Data – a Critical Resource for Higher Ed

Also published on LinkedIn: https://www.linkedin.com/pulse/data-critical-resource-higher-ed-terri-givensdata

About a year ago, one of my deans was arguing for a new piece of software to help with one of our accreditation processes. I realized that we should probably try to coordinate any new software purchases that were data related with other parts of campus that were using similar data, i.e., HR, admissions, development and the registrar’s office. When we all sat down around the table, it was clear that our data needs overlapped, but it wasn’t clear how we could meet those needs without dealing with legacy software that would be expensive to update, and any direction we looked was going to cost a significant amount of money. As I have discussed these issues with others in higher ed and in industry, it’s clear that data and how to manage it is a difficult but critical issue that needs to be addressed on a variety of fronts.

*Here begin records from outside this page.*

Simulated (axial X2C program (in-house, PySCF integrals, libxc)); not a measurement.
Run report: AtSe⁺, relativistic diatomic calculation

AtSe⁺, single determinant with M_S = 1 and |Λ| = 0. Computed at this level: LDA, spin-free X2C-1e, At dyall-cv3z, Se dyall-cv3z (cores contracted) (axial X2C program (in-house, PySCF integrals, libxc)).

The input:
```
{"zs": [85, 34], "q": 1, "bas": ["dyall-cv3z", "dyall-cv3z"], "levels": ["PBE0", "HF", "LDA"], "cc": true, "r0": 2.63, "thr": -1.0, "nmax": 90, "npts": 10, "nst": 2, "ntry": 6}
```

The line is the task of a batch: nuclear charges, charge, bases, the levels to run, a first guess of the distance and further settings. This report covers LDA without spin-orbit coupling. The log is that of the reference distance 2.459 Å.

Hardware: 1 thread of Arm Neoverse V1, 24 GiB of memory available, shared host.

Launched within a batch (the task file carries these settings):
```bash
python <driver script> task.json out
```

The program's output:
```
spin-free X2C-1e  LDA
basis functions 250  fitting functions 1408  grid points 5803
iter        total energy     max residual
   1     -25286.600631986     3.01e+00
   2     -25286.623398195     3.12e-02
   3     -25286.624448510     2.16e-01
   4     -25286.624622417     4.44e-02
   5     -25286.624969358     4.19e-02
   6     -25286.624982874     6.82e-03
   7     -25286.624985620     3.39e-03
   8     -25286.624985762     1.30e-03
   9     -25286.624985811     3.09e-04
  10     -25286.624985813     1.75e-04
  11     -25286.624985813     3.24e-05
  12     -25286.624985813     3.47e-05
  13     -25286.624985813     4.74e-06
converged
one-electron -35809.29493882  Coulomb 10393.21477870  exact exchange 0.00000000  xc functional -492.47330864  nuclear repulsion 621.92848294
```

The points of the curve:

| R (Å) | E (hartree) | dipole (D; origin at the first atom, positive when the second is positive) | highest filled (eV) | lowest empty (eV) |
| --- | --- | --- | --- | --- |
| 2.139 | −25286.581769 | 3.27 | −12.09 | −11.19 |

When I decided to take the provost position at Menlo College three years ago, I was excited at the prospect of moving back to the San Francisco Bay area, and Silicon Valley, in particular. I had a particular interest in the ed tech ecosystem that was developing and new initiatives that were starting to change the face of education. What I have learned over the last three years is that one of the most important, yet underappreciated resources for academic administrators is the data that we can gather in our programs and how important that data is to the ability of our institutions to thrive in a changing environment. I am also starting to learn the role that ed tech, and Silicon Valley more broadly, is playing in the development of tools to deal with these issues. What I am finding is that there is a need for more collaboration with the players in tech, particularly from those of us in academic administration.

It’s clear that data is important for admissions, assessment, retention and tracking alumni, but what has become more clear to me, particularly over the last year, is the need for academic administrators to have a better understanding of the way that data and software are linked. I admit that until I started dealing in more detail with accreditation issues around assessment and collecting data for program learning outcomes, I was blissfully unaware of the potential and need for collecting data within academic affairs. I knew that syllabi had to let students know what we expected them to learn, and that we should be able to document what our students have learned by the time they graduate, but in the past year I have had to get into the granular details of what it means to actually design academic programs in a way that allows data to be collected, and ultimately for that data to be used for updating courses and making changes to curriculum.

I’m grateful to organizations like Salesforce.org who have had the foresight to bring together provosts and presidents to discuss innovation in higher ed in California. When I attended their Higher Ed Summit in Washington DC this past March, I learned a great deal about the wide range of uses of Salesforce and ways that it can be customized through apps. What surprised me was how few academic administrators were there who weren’t in IT, admissions, or development. Administrators who come from the faculty ranks rarely have expertise in data management or software, but given the need to provide our faculty with the tools they need, for assessment in particular, it’s important that we understand where data is coming from, and how it can be utilized from admissions all the way through the processing of alumni data. For example, how can we know if our students are learning what they need to know if we aren’t tracking our alumni and their job outcomes? We need to make sure we are getting feedback and then get that data to our faculty in a way that allows them to understand what is and isn’t working in the classroom.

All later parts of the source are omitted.